Closed GKresearch closed 10 months ago
Hey @GKresearch!
Congrats on your first ever PR as a contributor and congrats to me on my first ever "3rd party" slendr PR! :D
Thanks for this!
As I said, I'm a bit swamped right now but will do my best to poke into this maybe next week. What you wrote elsewhere seemed to indicate that you got things working on Windows to a +/- desirable state for you, so hopefully this won't be a hold up for you to move further with your work.
Once I make progress, you will get a ping from this PR. I do think that in addition to running the GitHub Actions testing pipeline on Windows (done on GitHub's servers), it will be useful to run things on a normal Windows computer. So this is one favor I'd ask from you at a later point.
Actually, on a related note -- @GKresearch can I ask how does one run and install SLiM on Windows?
On unix GitHub Actions servers I do this. But in order to plug the result of this PR into their Windows servers, I'll need a way to:
a) install SLiM in an automated way, b) run it from the command line.
I suspect b) is one of the things that your updates deals with.
Hi @bodkan,
I'm happy to run tests if needed on my computer.
You are correct that it my fix is only for b) as far as I am aware. As mentioned briefly, I used conda to download SLiM through the conda-forge channel. The other ways to install SLiM on Windows that I am aware of are the ones mentioned in the SLiM manual which is just to either build from source or through the MSYS installer. I think the easiest way of making an automated SLiM installation is to add the conda-forge channel to you setup_env() command and install SLiM through conda.

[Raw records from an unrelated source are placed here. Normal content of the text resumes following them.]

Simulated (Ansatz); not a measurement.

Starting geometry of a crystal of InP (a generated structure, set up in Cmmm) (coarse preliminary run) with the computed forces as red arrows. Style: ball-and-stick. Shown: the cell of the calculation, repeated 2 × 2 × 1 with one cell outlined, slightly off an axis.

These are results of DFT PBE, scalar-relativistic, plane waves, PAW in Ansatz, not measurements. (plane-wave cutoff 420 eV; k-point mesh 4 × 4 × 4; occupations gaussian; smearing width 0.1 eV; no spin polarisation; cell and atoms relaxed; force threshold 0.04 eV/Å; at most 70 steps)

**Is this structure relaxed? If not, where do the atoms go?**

Ah, I didn't notice that you mentioned previously that you installed SLiM through conda, sorry about that.
I'm personally not a big conda fan for various socio-technical reasons (I use it inside setup_env()
only as an easy way to get the same compiled Python binary across operating systems)... and I'm hesitant to include this inside setup_env()
because that would make me responsible for debugging related user issues with conda itself (unfortunately there's already quite a lot of this even in the current simple situation)... BUT, you raise an excellent point:
I can install conda and then SLiM really easily on GitHub's Windows servers in an automated way, and then simply pick up the path to the SLiM binary installed in this way. That's a great idea. I seem to remember that slendr's slim()
function has a binary =
argument to set the path manually, if needed.
Thanks so much! It's so nice to have someone to talk through this together. :)
I'll be in touch.
Yeah, I used the slim_path argument myself when running this command since I had trouble adding the slim binary to $PATH.
Hey, sorry for the massive delay with this. Somewhat surprisingly, the spatial SLiM-related slendr features have been less of a focus in the group recently, so I found it hard to dedicate time to this. That said, an important (but long dormant) spatially-explicit project of mine has been raised from the dead, so I hope to finally polish the changes in this PR and merge them into the main slendr branch before the end of the year! I have a student here who is a Windows user, so I will finally have some hands-on opportunity for testing things.
Thanks for your patience! I'll post updates here as they come up.
The work is being continued in #149.
Hi Martin,
Here is my edit to try and get the slim command working in Windows. The primary changes are with the slim command line request with specific changes to the pathing. I hope this pull request works appropriately, let me know if there are any issues.
Couple of notes: I'm on a Windows 11 machine. My slim is held in a conda environment and was downloaded through conda-forge. I call the slim path directly with the "slim_path" option in your slim() R command. I used you setup_env() to get access to the necessary python modules. Other than that, these changes were sufficient to allow me to work through the tutorial that you have on the slendr website. I mention this briefly in notes in the code itself, but I did not test anything regarding the slim gui, this was command line only.